Move numpy dataset to GPU memory

I’m looking to move my dataset to GPU memory (It’s fairly small and should fit). I thought something like this would work, but I end up with CUDA Error: initialization error:

class MyDataSet(Dataset):
    def __init__ (self, X,y,device='cpu'):
        '''
        So that we can move the entire dataset to the GPU.
        :param X: float32 data scaled numpy array
        :param y: float32 data scaled numpy vector
        :param device: 'cpu' or 'cuda:0'
        '''
        self.X = torch.from_numpy(X).to(device)
        # y vector needs to be in a column vector (or at least it
        # did in the normal dataset.)
        self.y = torch.from_numpy(y[:,None]).to(device)

    def __len__(self):
        return list(self.X.size())[0]

    def __getitem__(self, item):
        return self.X[item], self.y[item]
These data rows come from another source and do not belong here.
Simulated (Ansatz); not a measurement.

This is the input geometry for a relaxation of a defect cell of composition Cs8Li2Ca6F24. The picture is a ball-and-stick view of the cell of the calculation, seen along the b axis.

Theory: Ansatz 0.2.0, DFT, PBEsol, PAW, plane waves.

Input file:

Then I put it into use it to initialize a training set:

# device = 'cuda:0', X_train, and y_train are numpy arrays, float32
train = MyDataSet(X_train, y_train,device=device)
loader = DataLoader(train,batch_size=256,shuffle=True, num_workers=1)

I initialize my model and also send it to the GPU.

I start my training loop and it dies on the ‘enumerate(loader,0)’

for epoch in range(300):
    running_loss = 0.0
    for i, data in enumerate(loader, 0):  # <<--- This is where the error is thrown

        inputs, labels = data[0].to(device), data[1].to(device)
        #inputs, labels = data  # <-- in theory if data is all on GPU I shouldn't need to 'move' it there again.
        optimizer.zero_grad()
        outputs = model(inputs)
        loss = loss_fn(outputs, labels)
        loss.backward()
        optimizer.step()
        running_loss += loss.item()

Traceback (most recent call last):
File “nn.py”, line 116, in
for i, data in enumerate(loader, 0):
File “/torch/utils/data/dataloader.py”, line 819, in next
return self._process_data(data)
File “/torch/utils/data/dataloader.py”, line 846, in _process_data
data.reraise()
File “/torch/_utils.py”, line 369, in reraise
raise self.exc_type(msg)
RuntimeError: Caught RuntimeError in DataLoader worker process 0.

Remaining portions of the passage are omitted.